$200m is seized, 20 people arrested
Globe Correspondent / June 3, 2011
http://www.boston.com/news/local/massachusetts/articles/2011/06/03/authorities_break_multinational_narcotics_ring/
An undercover drug investigation in East Boston that kicked off an international money laundering sting has led to the seizure of millions of dollars in heroin, cocaine, and drug money, and charges against 20 suspected associates of Colombia’s largest drug cartel, state and federal officials announced yesterday.
The multiagency and multinational investigation, spanning four years, was based on the work of an undercover Massachusetts State Police trooper in Boston who posed as a member of the drug trafficking ring, wiring money to cartel members through bank accounts around the world.
The 20 people arrested yesterday, who were captured in Massachusetts and Colombia, are all slated to be tried in Boston on charges of laundering drug money through the region, US Attorney Carmen M. Ortiz said.
The DEA’s effort to “follow the money’’ from the initial pick-up, led agents through a tangled network of US businesses, Colombian exchange houses, the Black Market Peso Exchange, and bank accounts in multiple countries.
Officials estimated that as part of Operation Fire and Ice, they seized about $200 million in cash, more than 1,100 kilograms of cocaine and 46 kilograms of heroin around the world.
“If we can hit them in the pocket, where it hurts, we can make a significant dent,’’ Ortiz said.
Included in the arrests were three suspects with ties to Boston: Julissa Perez, 34, of Malden; Henderson Martinez, 22, also known as “Juan,’’ of Boston; and Roberto Torres-Colon, also known as “Chappa,’’ believed to be from Lawrence. An unnamed fourth suspect from Jamaica Plain is still at large, as are five suspects in Venezuela.

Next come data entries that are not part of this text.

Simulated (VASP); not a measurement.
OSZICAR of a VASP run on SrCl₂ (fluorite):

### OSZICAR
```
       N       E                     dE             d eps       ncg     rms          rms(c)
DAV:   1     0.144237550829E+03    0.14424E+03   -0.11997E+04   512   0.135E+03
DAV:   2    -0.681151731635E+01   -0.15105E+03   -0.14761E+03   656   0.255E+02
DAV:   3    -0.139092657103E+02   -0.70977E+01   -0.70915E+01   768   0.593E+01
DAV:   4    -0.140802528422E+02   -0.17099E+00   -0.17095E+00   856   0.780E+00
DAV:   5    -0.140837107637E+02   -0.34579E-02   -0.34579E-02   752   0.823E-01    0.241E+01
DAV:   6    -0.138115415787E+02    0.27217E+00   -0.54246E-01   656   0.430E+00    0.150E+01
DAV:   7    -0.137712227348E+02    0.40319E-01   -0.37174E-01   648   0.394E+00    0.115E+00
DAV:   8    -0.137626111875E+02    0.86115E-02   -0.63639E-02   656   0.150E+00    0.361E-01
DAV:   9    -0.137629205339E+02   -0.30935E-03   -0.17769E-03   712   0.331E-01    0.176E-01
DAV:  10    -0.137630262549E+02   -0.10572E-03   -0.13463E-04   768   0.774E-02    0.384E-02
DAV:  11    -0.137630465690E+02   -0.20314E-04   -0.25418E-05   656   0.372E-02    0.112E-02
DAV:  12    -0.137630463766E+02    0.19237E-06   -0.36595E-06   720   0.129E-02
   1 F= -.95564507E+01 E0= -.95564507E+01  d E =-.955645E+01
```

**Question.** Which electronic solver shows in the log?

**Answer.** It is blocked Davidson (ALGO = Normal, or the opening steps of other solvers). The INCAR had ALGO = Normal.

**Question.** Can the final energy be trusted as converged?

On June 1, 48 bank accounts controlled by the suspects were seized by agents in Los Angeles, Miami and New York. These accounts were identified after the DEA wire-transferred tens of millions of dollars into numerous US bank accounts, all of which were subpoenaed and analyzed for connections to the drug cartels.
“Money is the lifeblood of the cartels,’’ said Matthew Addington, assistant special agent in charge at the DEA, stressing how difficult it can be to stop cartels as large as this one. “If you stop the money, you kill the organization.’’
The investigation involved multiple US agencies, including the DEA, the Massachusetts State Police, and the Internal Revenue Service, as well as Italian and Colombian officials who helped track down suspected associates of the notorious Medellin drug cartel La Oficina de Evigado in Colombia.
At an afternoon press conference, Ortiz was joined by Giancarlo Capaldo, Italy’s chief anti-Mafia prosecutor; Brigadier General Cesar Augusto Pinzon Arana, the commander of an elite antidrug unit in Colombia; and Detective Vittorio Rizzi, commander of a special investigation unit for the Italian National Police in Rome.
“Every country has to . . . give to other countries whatever information it has,’’ Capaldo said, speaking through a translator. “This was a brilliant judicial coup in the war against international drug trafficking.’’
The operation began in 2007, when an undercover money laundering investigation in Massachusetts led to the infiltration of a network of money launderers and brokers based in Venezuela and Colombia, an affidavit released yesterday said.
The DEA set up undercover bank accounts in New York and Massachusetts, which undercover agents used to receive and wire money.
Over the next four years, the undercover agent made at least 59 drug money pick-ups in major US cities, multiple countries and a handful of areas in Massachusetts, including Boston, Woburn, Revere, and Somerville.
Some of the accounts were opened in the names of exchange houses, which are private Colombian financial institutions that provide brokerage and investment services, Ortiz said.
Others accounts were tied to Venezuelan, Colombian, and Florida businesses.
Ties to Florida ran deep in the investigation: In 2009, agents executed 60 warrants in Miami and seized more than $151 million from Bank of America accounts controlled by Rama K. Vyasulu, a Florida man who pled guilty to charges of money laundering.
Ortiz said the investigation of American banking institutions and accounts is ongoing, and declined to comment further.
Other key players were “money brokers’’ in South America, who arrange for couriers to deliver dollars from US drug sales to money launderers who pass the money through US bank accounts.
Then, traders on the Black Market Peso Exchange, a non-regulated currency exchange, convert the money using a dollar-peso exchange rate that is lower than the formal market rate.
“You can either follow the people, follow the drugs, or follow the money,’’ Capaldo said through his translator. “Italy tried to follow the money through the international transfer of currency.’’
Some of the money seized will go to Colombian and Italian governments, Addington said. Some of the US cut will go toward the federal deficit, and some will stay with the DEA.